At times, the Burmese government has attempted to limit usage of Western loans, especially from English. For example, in Burma, publications containing the word တယ်လီဗီးရှင် (directly transliterated from English "television") must be replaced with a Burmese substitute ရုပ်မြင်သံကြား, literally "see picture, hear sound." Another example is the Burmese word for vehicle, which is officially ယာဉ် ([jɪ̀ɴ] Pali derivative, "vehicle") but ကား ([ká] English loan, "car") in spoken Burmese. Some common English word loans have fallen out of usage, like ယူနီဗာစတီ ([jùnìbàsətì]), which has been replaced with a recent Pali loan တက္ကသိုလ် ([teʔkəðò]), created by the Burmese government and derived from တက္ကသီလ (takkasila) the Pali spelling of Taxila, an ancient university town in modern-day Pakistan.

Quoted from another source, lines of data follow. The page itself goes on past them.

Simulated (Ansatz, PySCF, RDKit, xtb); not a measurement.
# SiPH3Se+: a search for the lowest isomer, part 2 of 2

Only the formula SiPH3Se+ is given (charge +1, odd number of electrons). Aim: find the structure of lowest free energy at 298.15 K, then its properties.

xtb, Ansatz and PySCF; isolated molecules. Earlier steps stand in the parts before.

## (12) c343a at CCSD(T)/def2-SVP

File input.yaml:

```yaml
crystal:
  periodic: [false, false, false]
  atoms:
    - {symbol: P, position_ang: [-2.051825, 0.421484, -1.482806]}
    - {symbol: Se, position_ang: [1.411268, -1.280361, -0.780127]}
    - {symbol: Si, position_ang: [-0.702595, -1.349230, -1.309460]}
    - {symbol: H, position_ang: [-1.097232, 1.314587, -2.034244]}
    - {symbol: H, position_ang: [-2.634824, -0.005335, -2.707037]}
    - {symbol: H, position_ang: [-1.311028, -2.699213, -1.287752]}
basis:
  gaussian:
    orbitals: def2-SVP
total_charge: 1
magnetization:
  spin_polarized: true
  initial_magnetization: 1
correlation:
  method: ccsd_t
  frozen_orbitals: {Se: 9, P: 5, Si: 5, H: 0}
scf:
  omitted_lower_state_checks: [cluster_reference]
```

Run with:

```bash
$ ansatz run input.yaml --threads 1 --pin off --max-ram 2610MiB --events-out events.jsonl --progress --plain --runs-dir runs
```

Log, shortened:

Sampling of various Burmese script styles
The Burmese alphabet consists of 33 letters and 12 vowels, and is written from left to right. It requires no spaces between words, although modern writing usually contains spaces after each clause to enhance readability. Characterized by its circular letters and diacritics, the script is an abugida, with all letters having an inherent vowel အ (a. [a̰] or [ə]). The consonants are arranged into six consonant groups (called ဝဂ်) based on articulation, like other Brahmi scripts. Tone markings and vowel modifications are written as diacritics placed to the left, right, top, and bottom of letters.[4]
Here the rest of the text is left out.